Why You May Be Dropping Key Mobile Data From Your Observability Solution

If you have a business-critical mobile app, you may be surprised that your observability solution is dropping a large percentage of your mobile app observability data. That is because data from mobile devices is frequently delayed from when it is collected client-side to when it is ingested server-side. But why exactly, and how does it affect observability in your mobile experiences?

The Reality of Collecting Data From Mobile Devices

When collecting data from mobile devices, you must accept that — unlike backend observability — you don’t control the whole system. The devices you are collecting data from are out in the wild in people’s hands. As such, they are a heterogeneous data source with widely varying usage patterns and network connectivity.

The assumption in backend and web monitoring — that the user has a connection to the observability service — does not hold for mobile, some observability tools have this explicit expectation of near-constant connectivity. However, in mobile apps, people’s connectivity varies wildly.

This brings us to one of the harsh realities of mobile observability — data is frequently delayed. Data collected on mobile devices can take hours, or even days, to reach backend systems.

To put this in perspective, most DevOps teams would consider a server being offline for a single day, and not delivering observability data, to be very much out of the norm. With some mobile apps, that is the norm rather than the exception.

What Contributes to Data Delays in Mobile Apps?

One key way that mobile apps vary in their data delay profiles is their usage patterns. Consider health and wellness apps used in remote areas for navigating trails or internal productivity apps for use in warehouses, agricultural areas or oil rigs. Wherever connectivity is strained, you will see larger data delays.

However, a key benefit of mobile apps is that they can be used anywhere. So, even location-agnostic apps related to shopping and mobile games can have heavy usage under poor connectivity. People play mobile games when they are taking the metro or bus ride. Additionally, they place mobile food orders while driving to a nearby fast-food restaurant.

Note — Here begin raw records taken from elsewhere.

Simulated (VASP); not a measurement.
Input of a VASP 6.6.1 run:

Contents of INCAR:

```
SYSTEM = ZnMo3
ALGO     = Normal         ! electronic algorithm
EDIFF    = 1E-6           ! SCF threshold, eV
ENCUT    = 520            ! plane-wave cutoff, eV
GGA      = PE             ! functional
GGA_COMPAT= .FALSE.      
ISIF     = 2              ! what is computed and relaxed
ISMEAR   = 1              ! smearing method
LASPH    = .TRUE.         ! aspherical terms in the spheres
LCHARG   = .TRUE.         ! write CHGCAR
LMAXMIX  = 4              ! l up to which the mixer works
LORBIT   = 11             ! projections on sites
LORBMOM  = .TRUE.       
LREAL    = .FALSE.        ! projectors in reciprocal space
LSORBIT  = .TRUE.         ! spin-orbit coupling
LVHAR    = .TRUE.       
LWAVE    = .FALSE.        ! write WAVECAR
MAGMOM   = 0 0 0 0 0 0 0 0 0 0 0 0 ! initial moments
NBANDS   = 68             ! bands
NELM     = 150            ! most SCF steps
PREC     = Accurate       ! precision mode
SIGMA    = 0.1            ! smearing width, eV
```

As a further example, in our customer base — which includes mobile apps across every industry and category — we only see a small percentage of apps that do not have any instances of data that is delayed by at least a day.

Beyond usage patterns, the iOS and Android ecosystems also impact the data delay. When apps crash on iOS, the crash will not be reported until the app is relaunched. On Android, the situation is a little better where most crashes that happen in Java or Kotlin code can be reported with limited delay if there is an internet connection. However, crashes that occur in native code will not be reported until the next app launch. Thus, the end users’ behavior, especially on iOS, impacts when you receive the data that indicates that you have a stability problem in your app.

Why Do These Data Delays Matter?

Let’s start with the obvious: You want a complete picture of what your mobile app is doing. If your backend system discards any data that arrives three hours after it was collected on a device, you will have a large visibility gap. In the graph below, you can see how much visibility you would lose from discarding delayed data.

The above data is pulled from a customer that has above-average data delays. Note how 25% of data does not arrive for at least two days after it is collected on the mobile device, and 100% of data does not arrive for approximately one week.

Why Would You Ever Discard Delayed Data?

So, if this is typical behavior for mobile applications, it begs the question — why would you ever discard delayed data? This is not typical behavior for backend observability. If your system was designed to handle data from backend applications, supporting delayed data is probably not a concern that you had. While it may not be that challenging to modify, or costly to operate, a system capable of handling delayed data when the data volumes are moderate, once you get to larger data volumes, you will start to experience serious challenges.

At Embrace, we have been focusing on mobile observability, so we have built our system from day one with the expectation that we will be getting a substantial amount of data that is delayed. We have chosen building blocks that allowed us to efficiently store delayed data and used data schema that accommodated the delayed data to be stored and queried, such that the larger time windows that must be considered did not lead to excessive penalties in query performance.

If mobile is a growing priority within your organization, you should already be planning for how you will address issues with delayed data at scale.

What Can You Do Today About Delayed Data Issues?

A simple solution is to use the time the data is reported to the observability service as the time of the event. However, this tends to lead to more confusion. Let us consider how this would impact tracking crashes in a new app version that you just released.

Your team witnesses a spike in crashes, so you launch an investigation to track down the root cause and then release a new version. The crash rate goes down, and all is good.

But what happens when users on the previous version that crashed — who were too frustrated to relaunch your app — have finally decided to give it another go? They relaunch the app, which sends a crash report from the device. If your observability tool marks those crashes as having just occurred, you might think the issue is still ongoing, even though you released a fix.

So why not do the right thing and map the data to the time that the events occurred? You will pay the price for doing so at either ingestion or query time, or sometimes both. Most commonly used databases that support scale at a cost-effective price point have tradeoffs that make ingesting delayed data non-trivial. If you take the simpler approach to ingestion though, you will end up paying the price at query time: You may be querying an order of magnitude more data, depending on how much delay you have decided to support, than you would under normal circumstances for non-delayed data.

Closing Thoughts

Given the value generated by mobile apps and how critical they are for many businesses today, operating based on a subset of observability data is not a sound strategy. Mobile applications cannot be monitored effectively by traditional observability solutions for many reasons, with the delayed nature of mobile data being critical.

You are not alone in realizing the challenge of getting the full picture of mobile observability data. The good news is that there are solutions today, from mobile-first approaches to configuring existing backend systems, to account for the sharp corners of mobile data capture. As mobile growth accelerates, we see open-source communities and governing groups rethink what mobile telemetry standards should be. It is exciting to see what mobile observability will look like soon.